British Friendship Society leader supports Agent Orange victims


(06/18/2003 -- 17:42GMT+7)

London, June 18 (VNA) - General Secretary of the Britain-Viet Nam Friendship Society Len Aldis has expressed his sympathy with Agent Orange victims in Viet Nam and criticised a rehearsal of the Viet Nam War in the forests outside Wolverhampton city in central England.

"War is never a game," the general secretary said in an article published by the Independence, Sunday Review on June 8.

"It is incredible that, 28 years after one of the most brutal wars in history there are people prepared to dress up in United States and Vietnamese uniforms to re-enact the war," he stressed.

Aldis said: "Every week in Viet Nam you read of people, mainly children, being killed or maimed by the shells still in the soil. Far worse is the legacy of the millions of litres of poision sprayed on South Viet Nam, destroying thousands of acres of forests and crops."

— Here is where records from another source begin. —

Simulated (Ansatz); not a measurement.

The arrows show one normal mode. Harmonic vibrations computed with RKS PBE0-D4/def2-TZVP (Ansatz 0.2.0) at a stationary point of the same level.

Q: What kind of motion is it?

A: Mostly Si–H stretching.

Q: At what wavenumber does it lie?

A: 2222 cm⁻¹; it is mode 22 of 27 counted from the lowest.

"These are nearly one million "living" victims of Agent Orange, suffering from illness and disabilities, even into third generation, many need 24-hour care," the general secretary underlined.

In conclusion, he said: "The Viet Nam War, as with any war, was not, and is not, a game to be played in the forests outside Wolverhamton or anywhere else."

He told a London-based Viet Nam News Agency (VNA) correspondent that many Britons had shared his view and would follow him to oppose such "game".

Aldis said that so far 76 MPs have signed an early Day Motion to support victims of Agent Orange.